From: Jerome Glisse <j.glisse@gmail.com>
To: Ingo Molnar <mingo@kernel.org>
Cc: Dave Hansen <dave.hansen@linux.intel.com>,
Dan Williams <dan.j.williams@intel.com>,
Linus Torvalds <torvalds@linux-foundation.org>,
Linux Kernel Mailing List <linux-kernel@vger.kernel.org>,
Boaz Harrosh <boaz@plexistor.com>, Jan Kara <jack@suse.cz>,
Mike Snitzer <snitzer@redhat.com>, Neil Brown <neilb@suse.de>,
Benjamin Herrenschmidt <benh@kernel.crashing.org>,
Heiko Carstens <heiko.carstens@de.ibm.com>,
Chris Mason <clm@fb.com>, Paul Mackerras <paulus@samba.org>,
"H. Peter Anvin" <hpa@zytor.com>, Christoph Hellwig <hch@lst.de>,
Alasdair Kergon <agk@redhat.com>,
"linux-nvdimm@lists.01.org" <linux-nvdimm@lists.01.org>,
Mel Gorman <mgorman@suse.de>,
Matthew Wilcox <willy@linux.intel.com>,
Ross Zwisler <ross.zwisler@linux.intel.com>,
Rik van Riel <riel@redhat.com>,
Martin Schwidefsky <schwidefsky@de.ibm.com>,
Jens Axboe <axboe@kernel.dk>, Theodore Ts'o <tytso@mit.edu>,
"Martin K. Petersen" <martin.petersen@oracle.com>,
Julia Lawall <Julia.Lawall@lip6.fr>, Tejun Heo <tj@kernel.org>,
linux-fsdevel <linux-fsdevel@vger.kernel.org>,
Andrew Morton <akpm@linux-foundation.org>,
paulmck@linux.vnet.ibm.com
Subject: Re: [PATCH v2 00/10] evacuate struct page from the block layer, introduce __pfn_t
Date: Thu, 7 May 2015 16:18:17 -0400 [thread overview]

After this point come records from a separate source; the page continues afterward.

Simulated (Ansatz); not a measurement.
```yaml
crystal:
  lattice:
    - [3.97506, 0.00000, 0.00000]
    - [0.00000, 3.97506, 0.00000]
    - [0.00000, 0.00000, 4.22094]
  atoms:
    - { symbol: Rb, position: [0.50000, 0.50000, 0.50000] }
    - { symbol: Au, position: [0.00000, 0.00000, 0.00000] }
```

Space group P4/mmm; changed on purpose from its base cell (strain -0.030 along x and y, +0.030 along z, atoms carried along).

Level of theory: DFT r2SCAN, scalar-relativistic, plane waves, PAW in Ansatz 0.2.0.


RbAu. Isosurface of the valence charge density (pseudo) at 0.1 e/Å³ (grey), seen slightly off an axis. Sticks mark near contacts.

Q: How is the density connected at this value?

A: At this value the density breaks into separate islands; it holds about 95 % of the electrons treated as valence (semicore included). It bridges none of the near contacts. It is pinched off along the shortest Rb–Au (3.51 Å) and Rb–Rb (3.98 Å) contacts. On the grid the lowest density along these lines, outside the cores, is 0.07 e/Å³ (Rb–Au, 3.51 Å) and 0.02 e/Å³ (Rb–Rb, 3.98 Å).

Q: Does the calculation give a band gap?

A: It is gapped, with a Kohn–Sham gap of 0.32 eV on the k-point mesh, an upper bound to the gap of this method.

Message-ID: <20150507201815.GD5966@gmail.com> (raw)
In-Reply-To: <20150507195313.GA23597@gmail.com>
On Thu, May 07, 2015 at 09:53:13PM +0200, Ingo Molnar wrote:
>
> * Ingo Molnar <mingo@kernel.org> wrote:
>
> > > Is handling kernel pagefault on the vmemmap completely out of the
> > > picture ? So we would carveout a chunck of kernel address space
> > > for those pfn and use it for vmemmap and handle pagefault on it.
> >
> > That's pretty clever. The page fault doesn't even have to do remote
> > TLB shootdown, because it only establishes mappings - so it's pretty
> > atomic, a bit like the minor vmalloc() area faults we are doing.
> >
> > Some sort of LRA (least recently allocated) scheme could unmap the
> > area in chunks if it's beyond a certain size, to keep a limit on
> > size. Done from the same context and would use remote TLB shootdown.
> >
> > The only limitation I can see is that such faults would have to be
> > able to sleep, to do the allocation. So pfn_to_page() could not be
> > used in arbitrary contexts.
>
> So another complication would be that we cannot just unmap such pages
> when we want to recycle them, because the struct page in them might be
> in use - so all struct page uses would have to refcount the underlying
> page. We don't really do that today: code just looks up struct pages
> and assumes they never go away.
I still think this is doable, like i said in another email, i think we
should introduce a special pfn_to_page_dev|pmem|waffle|somethingyoulike()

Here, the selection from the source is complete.